Architecture overview - Research Service Workbench on AWS

Architecture overview

This section provides a reference implementation architecture diagram for the components deployed with this solution.

Architecture diagram

Deploying this solution with the default parameters deploys the following components in your AWS account.

Figure 1: Research Service Workbench architecture on AWS

Figure 1: Research Service Workbench architecture on AWS

Note

AWS CloudFormation resources are created from AWS Cloud Development Kit (AWS CDK) (AWS CDK) constructs.

The high-level process flow for the solution components deployed with the AWS CloudFormation template is as follows:

  1. Deploy using CloudFormation template or by using the CDK CLI in the main account and hosting account subsequently.

  2. Users get access based on group permissions stored in the encrypted Amazon DynamoDB authorization table.

  3. Systems Manager processes the shared documents from the main account in the hosting account to launch the environment.

  4. To launch an environment, AWS Service Catalog runs the AWS CloudFormation template within the product.

  5. CloudFormation creates a stack from the template to launch the environment within the Virtual Private Cloud (VPC) of the Hosting Account. Environments are created within Public Subnets of the VPC. An example of these environments is an Amazon SageMaker notebook.

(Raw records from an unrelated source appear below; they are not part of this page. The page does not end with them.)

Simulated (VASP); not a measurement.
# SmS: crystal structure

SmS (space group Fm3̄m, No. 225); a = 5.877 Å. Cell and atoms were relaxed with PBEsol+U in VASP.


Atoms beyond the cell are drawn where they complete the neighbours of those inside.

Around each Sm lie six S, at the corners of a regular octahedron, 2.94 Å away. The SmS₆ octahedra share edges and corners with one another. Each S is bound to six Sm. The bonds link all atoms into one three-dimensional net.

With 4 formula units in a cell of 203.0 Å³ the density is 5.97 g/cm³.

  6. After creation, environments within the hosting account can connect to the Amazon Simple Storage Service (Amazon S3) artifacts bucket in the main account to set up custom scripts in the instance. After creation, environments created with attached datasets can access datasets within the Amazon S3 datasets bucket through Access Points in the main account.

  7. IT Admins can customize the source code hosted on GitHub, including full customization of environment lifecycles (launch, terminate, start, and stop) and connection. Changes to source code require re-deployment to take effect.

  8. IT Admins can publish custom environment types to Service Catalog within the main account.

  9. Users can request pre-signed S3 URLs through an RSW API endpoint. With the pre-signed S3 URL, users can add data to datasets within the Datasets S3 bucket in the main account.

Bring Your Own Network (BYON) architecture

Bring Your Own Network (BYON) is an alternative architecture for Research Service Workbench on AWS where you deploy the solution into an existing network configuration. In addition to the previous architecture details, the Application Load Balancer can be deployed into an existing VPC and a set of either private or public subnets by specifying those values in the configuration files during deployment.

Figure 2: BYON architecture on AWS

Figure 2: BYON architecture on AWS

Note

AWS CloudFormation resources are created from AWS Cloud Development Kit (AWS CDK) (AWS CDK) constructs.

In addition to the previous architecture diagram, the high-level process flow for the BYON solution components deployed is as follows:

  1. Incoming traffic is balanced using an Application Load Balancer in a VPC subnet within the main account. Depending on configuration, the subnets can be private or public and be deployed to multiple Availability Zones.

  2. When creating an environment, CloudFormation launches an environment within the VPC of the hosting account using a stack from the template. Depending on your network configuration, environments deploy within either public or private subnets of the VPC. An example of these environments is a SageMaker notebook. How you onboard a hosting account affects the architecture of the subnets.

AWS Well-Architected design considerations

This solution was designed with best practices from the AWS Well-Architected Framework which helps customers design and operate reliable, secure, efficient, and cost-effective workloads in the cloud.

This section describes how the design principles and best practices of the Well-Architected Framework were applied when building this solution.

Operational excellence

This section describes how the principles and best practices of the operational excellence pillar were applied when designing this solution.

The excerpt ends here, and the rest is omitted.